December 10, 1990 will go down in the history of Bangladesh as the day that saw the ouster of the hated military dictator Hossain Mohammad Ershad. What has passed many of us by since; Ershad was overthrown by a youth led mass movement. Fed up with the incessant chicanery of their “leaders” in their dealings with the dictator of nearly a decade, it was the only time that the youth front of Awami League, BNP and even Jamaat joined hand in an unprecedented display of unity – the rest is history. For the political landscape it was to see the return of semblance of representative democracy after 1975, a wait of almost 15 years. On the cultural landscape it would usher in a new era, where freedom of expressions, denied and subverted for decades were to be restored and enter center stage of popular imagination.

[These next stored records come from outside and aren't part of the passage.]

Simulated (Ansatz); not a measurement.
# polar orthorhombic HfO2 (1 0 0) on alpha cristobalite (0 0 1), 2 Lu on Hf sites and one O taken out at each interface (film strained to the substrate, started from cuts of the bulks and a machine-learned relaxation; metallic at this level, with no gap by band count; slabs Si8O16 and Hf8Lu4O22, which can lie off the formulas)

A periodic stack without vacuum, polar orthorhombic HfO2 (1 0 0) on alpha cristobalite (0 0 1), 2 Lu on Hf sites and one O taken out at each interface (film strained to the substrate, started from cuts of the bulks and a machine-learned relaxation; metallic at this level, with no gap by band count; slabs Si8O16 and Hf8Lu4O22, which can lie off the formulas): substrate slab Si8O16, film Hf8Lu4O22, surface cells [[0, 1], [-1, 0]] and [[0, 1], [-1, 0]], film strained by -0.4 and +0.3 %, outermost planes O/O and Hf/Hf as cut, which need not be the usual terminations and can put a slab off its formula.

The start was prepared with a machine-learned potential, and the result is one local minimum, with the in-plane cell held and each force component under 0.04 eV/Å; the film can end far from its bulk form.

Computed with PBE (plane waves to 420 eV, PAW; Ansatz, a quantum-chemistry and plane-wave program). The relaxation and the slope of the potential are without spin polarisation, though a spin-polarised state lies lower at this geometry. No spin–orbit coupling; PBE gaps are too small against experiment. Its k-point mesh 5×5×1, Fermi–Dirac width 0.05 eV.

The other historical event was the first ever open air concert held by Bangladesh Musical Bands Association (BAMBA) on December 16, 1990 at the Mall Square of Dhaka University – the same spot, where over a dozen students were killed in a last ditch gun battle with the henchman of the dictator. Over 50,000 people thronged the Mall to witness the free concert where more than 15 rock bands celebrated freedom away from the clutches of dictatorship. The momentous concert ended on a heartening note that evening, with an hour long performance by Shahjahan Munshi the visually challenged Baul from Manikgang.
Rock and Baul music tied a symbolic thread of commonality and unity on the day – and that was only a demonstration of newer things to appear on the horizon. Urban mainstream and rural “cultures” merged and as if by providence were set to rock in a manner unseen. The winds of change following the historical BAMBA concert saw rock music - stunted post-1975, re-emerge with strength and vitality – and together a noticeable shift in repertoire and listening habits of the audience. From 1990 onwards newer and unheard of genres entered the Bengali soundscape. From pop rock, hard rock to thrash metal, to heavy metal and jazz-rock fusion etc, very quickly and resolutely became powerful musical genres in Bangladesh.
A young and appreciative audience was also lapping up Baul music for they realized and recognized that Bauls were part of our forefather’s rebellion against any form of oppression. Baul was our ancient roots rock tradition and the young just did not stop by giving it tokenistic lip service. Baul fusion was in fact just a few years away from happening. In 1996 the legendary band Feedback (the author was then its lead vocalist) much to the surprise of their urban fan based, launched a complete Baul fusion album. Titled “Bauliana” – the album show cased the possibilities of interpreting Baul music in a global music format. Experimenting not only with the works of Fakir Lalon Shah and other masters of some 200 years, the band notched up their presentations by including living Bauls themselves in the album.
The legendary Hiru Shah the oldest living Baul of the Lalon Shrine at the time and Santosh Baul of Bhanga, Faridpur (both now deceased) were featured in the album, that saw the beginning of a process of Masters joining in an urban production. “Bauliana” was the first Baul fusion album in the history of Bangladesh and was an instant “crossover hit” endearing the band not only to their existing fan base, but also in rural Bangladesh – where it also gave listeners a foretaste of the unique and emerging rock music movement.
The process of soul searching and introspection that is fundamental in Baul music and its philosophy soon became an ongoing praxis among new Baul fusion exponents - the majority of whom were from a generation that was born after the Liberation War of 1971. The Fine Arts Faculty campus in Dhaka University organised for the very first time a proper “Shadhu Shongo” with hundred of Bauls and Shadu Gurus in attendance. The times also opened up scopes for much younger Bauls emerging from the Akhara tradition to come to Dhaka to perform and record their works without been treated as “village bumpkins!” Outwardly the most potent indicator was; newer Baul music forms with the Akhara tradition notwithstanding, led to appreciation that had nothing in common with the closed, cliche and somewhat intolerant attitudes of the previous generation.